Tell it to Wall Street.
On Monday, a controversial government bailout plan was debated and oil notched one of its biggest one-day price gains in history, both good excuses for the major indexes to fall hard. Not as hard, though, as The Hollywood Reporter Showbiz 50, which lost 4.4% with only four of the stocks rising.
By comparison, the Dow was off 3.3%, the S&P 500 was down 3.8%, and the Nasdaq closed 4.2% lower.
Leading the Showbiz 50 decliners was Blockbuster, which was crushed for 15.4% on no news. The index’s biggest gainer was National CineMedia. The in-theater advertising firm saw its shares jump 6.9%, also on no news.

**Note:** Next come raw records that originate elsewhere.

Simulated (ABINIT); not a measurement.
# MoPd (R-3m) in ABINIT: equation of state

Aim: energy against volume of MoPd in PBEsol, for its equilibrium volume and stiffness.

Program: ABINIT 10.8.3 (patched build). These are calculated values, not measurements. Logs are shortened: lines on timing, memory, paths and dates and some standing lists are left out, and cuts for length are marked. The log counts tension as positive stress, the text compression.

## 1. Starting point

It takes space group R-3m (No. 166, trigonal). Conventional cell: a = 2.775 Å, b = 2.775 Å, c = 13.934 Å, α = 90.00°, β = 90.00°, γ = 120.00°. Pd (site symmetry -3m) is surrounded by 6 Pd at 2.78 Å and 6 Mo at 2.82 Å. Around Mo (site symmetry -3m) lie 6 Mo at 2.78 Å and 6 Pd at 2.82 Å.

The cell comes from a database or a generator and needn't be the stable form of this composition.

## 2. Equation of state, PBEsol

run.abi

Among the conglomerates, News Corp. suffered most, down 6.8%. Viacom was off 4.7%, Time Warner 4.5% and Disney 4.3%. Sony and CBS, though, beat the averages, falling 1% and 1.9%, respectively.
Weighing down the sector might be the revelation that the national TV scatter market is finally showing signs of weakness, one money manager said Monday.
“When media stocks have rallied it has been because investor confidence in the economic outlook has improved,” said Steve Birenberg of Northlake Capital Management.
“Media stocks will rally again when investors again improve their outlook,” he said.
Birenberg added, though, that advertising tends to lag into and out of economic slowdowns, so it could be a long time before media stocks recover to any meaningful extent.